It all started when we were brainstorming a project idea for our Master's thesis in Generative Artificial Intelligence. We couldn’t come up with anything solid, and at the same time, we were struggling to keep up with cybersecurity news across multiple websites. Given how fast-paced the field is, we needed a way to stay updated quickly and efficiently — and that’s how the idea was born.
To explain everything better, I’ve broken it down into two parts: the
news pipeline (how we gather and process news), and the
production website (where the public sees the final result).
First Version of the News System
We built an initial prototype that pulled RSS feeds from various cybersecurity sources. These articles were then summarized using AI — in both English and Spanish — and to our surprise, the results were excellent. The summaries were quick to read and linked directly to the original articles.
First Problem
After seeing how effective and inexpensive it was to generate summaries, we considered making the site public. But first, we researched the licenses of the RSS feeds. Turns out, only two of them allowed commercial use without restrictions. Since we planned to monetize the site through ads, most of those sources were off-limits.
Second Version of the News System
To address this, we pivoted to a model where we still used the RSS feeds, but instead of republishing them, we would conduct our own investigations and publish original articles — sidestepping licensing issues.
New Problem
This didn’t work as expected. RSS content was often too short, and even when visiting the linked sites, there wasn’t always enough information. The system ended up producing very few articles and was discarded.
Third Version of the News Pipeline
We asked the AI how to better query public sources using keywords. We defined 18 categories for different types of cybersecurity news and refined our method to extract headlines. Eventually, we created a working pipeline that gathers recent articles, groups them, checks for duplicates, and ensures we’re not repeating past content.
First Version of the Production Website
This version was pretty solid. We used Google News as our main source since it allowed many queries.
Problems:
1. All article URLs came from Google.
2. We had to use headless Chrome to bypass Google’s bot detection.
3. Content was in raw HTML, hard to parse.
4. It consumed a lot of resources and was slow.

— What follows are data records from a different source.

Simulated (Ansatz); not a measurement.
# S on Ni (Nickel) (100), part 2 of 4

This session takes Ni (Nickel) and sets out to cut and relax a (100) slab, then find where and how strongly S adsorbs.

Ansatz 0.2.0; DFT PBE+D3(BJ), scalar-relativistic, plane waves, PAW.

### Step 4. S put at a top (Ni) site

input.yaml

Second Version of the Production Website
We evaluated several news platforms. Finally, we chose an affordable provider delivering 10–20 articles daily. But after optimizing, it dropped to 2–5, so we added a second provider, now reaching 15–35 daily.
Still, we were missing one thing:
images.
Third Version of the Production Website
We bought access to a low-cost AI image generator. Initially full of clichés, we improved the prompts and got better results. We crop and convert images to lightweight formats and generate two versions per article (mobile and desktop).
Pipeline Update
We updated the pipeline to generate these images automatically every day.
Fourth Version of the Production Website
This week we translated the site into Brazilian Portuguese. It took just two days, and the full translation of nearly 700 articles cost
one dollar. We plan to support more languages soon.
Fifth Version of the Production Website
Currently in development. We’re working on multilingual support. Next languages: German, French, Italian.
Site Surprises
Since article classification is fully automated, some surprising stories appear: like the cybersecurity risks of obesity in the UK, or cheap phones lacking updates. Irrelevant articles are filtered early — only those with real potential are published.